From 1875 to 1902, black jockeys rode 15 of the first 28 winners of the Kentucky Derby, the most prestigious horse race in America. In the first Derby race, all but one of the riders was black, including the winner, Oliver Lewis, who rode a horse named Aristides. The trainer of the triumphant horse was also black.
Seventeen years later, the 90-pound Clayton rode Azra to victory, making up six horse lengths to edge two other contestants at the finish. Clayton would later ride Azra to victories in the Champagne Stakes, Clark Handicap, and Travers.
Competing in three later Kentucky Derbys, Clayton finished second twice and third once. His career effectively ended when he was arrested for allegedly fixing — that is, taking money to intentionally lose — a race in 1901. Charges were dismissed, but the racist backlash against black jockeys in the 1900s made riding opportunities scarce.
Clayton worked as a bellhop in a California hotel before dying of tuberculosis at age 40 in 1917.
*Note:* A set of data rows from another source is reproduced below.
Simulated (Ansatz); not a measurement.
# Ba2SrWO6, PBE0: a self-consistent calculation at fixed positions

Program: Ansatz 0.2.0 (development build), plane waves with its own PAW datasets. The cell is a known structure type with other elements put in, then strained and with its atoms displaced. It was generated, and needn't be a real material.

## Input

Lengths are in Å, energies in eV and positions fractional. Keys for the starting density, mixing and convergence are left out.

The best African-American jockey — possibly the best of any race — was Isaac Murphy, the first person to ride three Kentucky Derby winners. Murphy won in 1884 aboard Buchanan, in 1890 aboard Riley, and in 1891 aboard Kingman. His 44 percent winning rate is the highest of any jockey.
Jimmy Winkfield was the last African-American jockey to ride a Kentucky Derby winner. He won back-to-back Derbys in 1901 and 1902 before racist laws prevented black jockeys from competing with whites in most major U.S. horse races.